This flexibility properly reflects our respect for the lower federal courts that bear the brunt of adjudicating these cases. Because the two-step Saucier procedure is often, but not always, advantageous, the judges of the district courts and the courts of appeals are in the best position to determine the order of decisionmaking will best facilitate the fair and efficient disposition of each case.
Any misgivings concerning our decision to withdraw from the mandate set forth in Saucier are unwarranted. Our decision does not prevent the lower courts from following the Saucier procedure; it simply recognizes that those courts should have the discretion to decide whether that procedure is worthwhile in particular cases. Moreover, the development of constitutional law is by no means entirely dependent on cases in which the defendant may seek qualified immunity. Most of the constitutional issues that are presented in §1983 damages actions and Bivens cases also arise in cases in which that defense is not available, such as criminal cases and §1983 cases against a municipality, as well as §1983 cases against individuals where injunctive relief is sought instead of or in addition to damages. See Lewis, 523 U. S., at 841, n. 5 (noting that qualified immunity is unavailable “in a suit to enjoin future conduct, in an action against a municipality, or in litigating a suppression motion”).
We also do not think that relaxation of Saucier’s mandate is likely to result in a proliferation of damages claims against local governments. Compare Brief for Nat. Assn. of Counties et al., as Amici Curiae 29, 30 (“[T]o the extent that a rule permitting courts to bypass the merits makes it more difficult for civil rights plaintiffs to pursue novel claims, they will have greater reason to press custom, policy, or practice [damages] claims against local governments”). It is hard to see how the Saucier procedure could have a significant effect on a civil rights plaintiff’s decision whether to seek damages only from a municipal employee or also from the municipality. Whether the Saucier procedure is mandatory or discretionary, the plaintiff will presumably take into account the possibility that the individual defendant will be held to have qualified immunity, and presumably the plaintiff will seek damages from the municipality as well as the individual employee if the benefits of doing so (any increase in the likelihood of recovery or collection of damages) outweigh the litigation costs.
Nor do we think that allowing the lower courts to exercise their discretion with respect to the Saucier procedure will spawn “a new cottage industry of litigation … over the standards for deciding whether to reach the merits in a given case.” Brief for Nat. Assn. of Counties et al. as Amici Curiae 29, 30. It does not appear that such a “cottage industry” developed prior to Saucier, and we see no reason why our decision today should produce such a result.

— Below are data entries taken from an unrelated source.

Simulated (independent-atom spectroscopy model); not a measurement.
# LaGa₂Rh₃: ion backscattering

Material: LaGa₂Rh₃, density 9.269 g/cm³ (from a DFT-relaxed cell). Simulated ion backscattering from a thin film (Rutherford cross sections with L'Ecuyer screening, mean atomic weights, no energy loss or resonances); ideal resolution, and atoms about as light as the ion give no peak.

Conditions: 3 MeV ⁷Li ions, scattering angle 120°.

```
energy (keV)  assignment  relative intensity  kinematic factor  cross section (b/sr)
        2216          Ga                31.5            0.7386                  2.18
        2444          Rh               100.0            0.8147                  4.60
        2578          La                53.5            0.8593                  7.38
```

Turning to the conduct of the officers here, we hold that petitioners are entitled to qualified immunity because the entry did not violate clearly established law. An officer conducting a search is entitled to qualified immunity where clearly established law does not show that the search violated the Fourth Amendment. See Anderson, 483 U. S., at 641. This inquiry turns on the “objective legal reasonableness of the action, assessed in light of the legal rules that were clearly established at the time it was taken.” Wilson v. Layne, 526 U. S. 603, 614 (1999) (internal quotation marks omitted); see Hope v. Pelzer, 536 U. S. 730, 739 (2002) (“[Q]ualified immunity operates to ensure that before they are subjected to suit, officers are on notice their conduct is unlawful” (internal quotation marks omitted)).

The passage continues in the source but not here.